Constructor using std::forward

Question

To my knowledge, the two common ways of efficiently implementing a constructor in C++11 are using two of them

Foo(const Bar& bar) : bar_{bar} {};
Foo(Bar&& bar)      : bar_{std::move(bar)} {};

or just one in the fashion of

Foo(Bar bar) : bar_{std::move(bar)} {};

with the first option resulting in optimal performance (e.g. hopefully a single copy in case of an lvalue and a single move in case of an rvalue), but needing 2^N overloads for N variables, whereas the second option only needs one function at the cost of an additional move when passing in an lvalue.

This shouldn't make too much of an impact in most cases, but surely neither choice is optimal. However one could also do the following:

template<typename T>
Foo(T&& bar) : bar_{std::forward<T>(bar)} {};

This has the disadvantage of allowing variables of possibly unwanted types as the bar parameter (which is a problem I'm sure is easily resolved using template specialization), but in any case performance is optimal and the code grows linearly with the amount of variables.

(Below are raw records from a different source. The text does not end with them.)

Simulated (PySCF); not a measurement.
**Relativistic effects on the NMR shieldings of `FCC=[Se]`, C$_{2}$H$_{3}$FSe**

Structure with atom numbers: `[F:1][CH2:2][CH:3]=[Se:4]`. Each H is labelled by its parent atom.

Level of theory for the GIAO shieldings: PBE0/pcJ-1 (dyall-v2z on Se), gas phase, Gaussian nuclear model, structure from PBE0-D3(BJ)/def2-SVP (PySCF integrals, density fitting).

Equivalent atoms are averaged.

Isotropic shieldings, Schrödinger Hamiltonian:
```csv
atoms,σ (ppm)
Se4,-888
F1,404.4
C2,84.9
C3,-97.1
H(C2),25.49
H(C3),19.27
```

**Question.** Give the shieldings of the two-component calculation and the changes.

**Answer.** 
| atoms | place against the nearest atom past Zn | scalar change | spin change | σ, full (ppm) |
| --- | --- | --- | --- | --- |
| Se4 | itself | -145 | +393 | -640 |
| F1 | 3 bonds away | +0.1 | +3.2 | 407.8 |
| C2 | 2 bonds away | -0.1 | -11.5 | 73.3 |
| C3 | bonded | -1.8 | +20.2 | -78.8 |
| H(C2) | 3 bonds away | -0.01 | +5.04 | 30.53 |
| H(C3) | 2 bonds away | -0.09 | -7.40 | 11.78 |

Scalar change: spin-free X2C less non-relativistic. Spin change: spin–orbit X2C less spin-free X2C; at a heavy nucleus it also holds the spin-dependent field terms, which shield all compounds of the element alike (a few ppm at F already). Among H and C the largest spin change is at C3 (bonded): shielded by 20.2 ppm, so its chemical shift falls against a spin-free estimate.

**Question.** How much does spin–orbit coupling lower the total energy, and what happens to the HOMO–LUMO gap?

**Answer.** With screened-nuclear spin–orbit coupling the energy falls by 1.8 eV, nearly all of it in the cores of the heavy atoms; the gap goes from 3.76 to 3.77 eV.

Why is nobody using something like forward for this purpose? Isn't it the most optimal way?

Answer 1

People do perfect forward constructors.

There are costs.

First, the cost is that they must be in the header file. Second, each use tends to result in a different constructor being created. Third, you cannot use {}-like initialization syntax for the objects you are constructing from.

Fourth, it interacts poorly with the Foo(Foo const&) and Foo(Foo&&) constructors. It will not replace them (due to language rules), but it will be selected over them for Foo(Foo&). This can be fixed with a bit of boilerplate SFINAE:

template<class T,
  std::enable_if_t<!std::is_same<std::decay_t<T>, Foo>{},int> =0
>
Foo(T&& bar) : bar_{std::forward<T>(bar)} {};

which now is no longer preferred over Foo(Foo const&) for arguments of type Foo&. While we are at it we can do:

Bar bar_;
template<class T,
  std::enable_if_t<!std::is_same<std::decay_t<T>, Foo>{},int> =0,
  std::enable_if_t<std::is_constructible<Bar, T>{},int> =0
>
Foo(T&& bar) :
  bar_{std::forward<T>(bar)}
{};

and now this constructor only works if the argument can be used to construct bar.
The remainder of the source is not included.